Thursday, January 3, 2008

back from a far horizon

Sometimes, when things shift, it's hard effort--straining against another language, and suddenly losing to it, and rising from where one was thrown, touching everything, and hearing another name for it. Wrestling with ideas, trying to force them into pattern, and suddenly having the pattern become clear.

Sometimes the shift is paradigm.

I count the hours
you count the days together
we count the minutes in this passion play
walk dusty miles
and I ride that train
on a first class ticket
just to be with you again


Thrown up on the far shore, and the train moved against all expectation for the broken thing it had become. It moved slowly, to be sure, chugging nearly painfully into the mountains, laboring into the heights.

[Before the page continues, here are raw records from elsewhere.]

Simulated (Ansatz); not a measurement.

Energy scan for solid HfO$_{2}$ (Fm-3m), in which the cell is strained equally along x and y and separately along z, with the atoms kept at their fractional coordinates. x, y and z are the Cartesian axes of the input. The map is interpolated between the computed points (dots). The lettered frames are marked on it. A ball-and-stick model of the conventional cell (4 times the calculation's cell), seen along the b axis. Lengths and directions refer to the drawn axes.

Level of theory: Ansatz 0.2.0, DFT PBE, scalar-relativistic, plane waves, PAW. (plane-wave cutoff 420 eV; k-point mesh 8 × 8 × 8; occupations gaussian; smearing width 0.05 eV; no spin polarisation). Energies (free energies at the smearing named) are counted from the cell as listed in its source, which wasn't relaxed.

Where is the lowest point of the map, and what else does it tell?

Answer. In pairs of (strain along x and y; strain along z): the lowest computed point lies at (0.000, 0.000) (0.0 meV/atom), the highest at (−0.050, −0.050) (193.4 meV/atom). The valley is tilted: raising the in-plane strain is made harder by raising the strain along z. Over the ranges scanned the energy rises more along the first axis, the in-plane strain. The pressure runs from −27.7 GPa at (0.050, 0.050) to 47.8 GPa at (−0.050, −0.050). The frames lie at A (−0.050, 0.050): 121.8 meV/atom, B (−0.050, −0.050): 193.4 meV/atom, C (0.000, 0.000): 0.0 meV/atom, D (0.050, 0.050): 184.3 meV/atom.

It's not going to be easy, I think, and I'm not wrong. I could get out and walk faster. But we keep going, it's important, essential, vital in some sense, this current psychopomp.

picking up tired feet
back from a far horizon
cleaned up and brushed down
dressed to look the part
fresh from God's garden
I bring a gift of roses
to stand in sweet spring water
and press them to your heart


I cling to the struts, fighting for reason, fighting against sleep, fighting until we find a good resting spot, and begin trying to slow the train down from "ridiculously slow" to "barely moving" once I see the sketch against the mountains that might be, just might be, a refueling station.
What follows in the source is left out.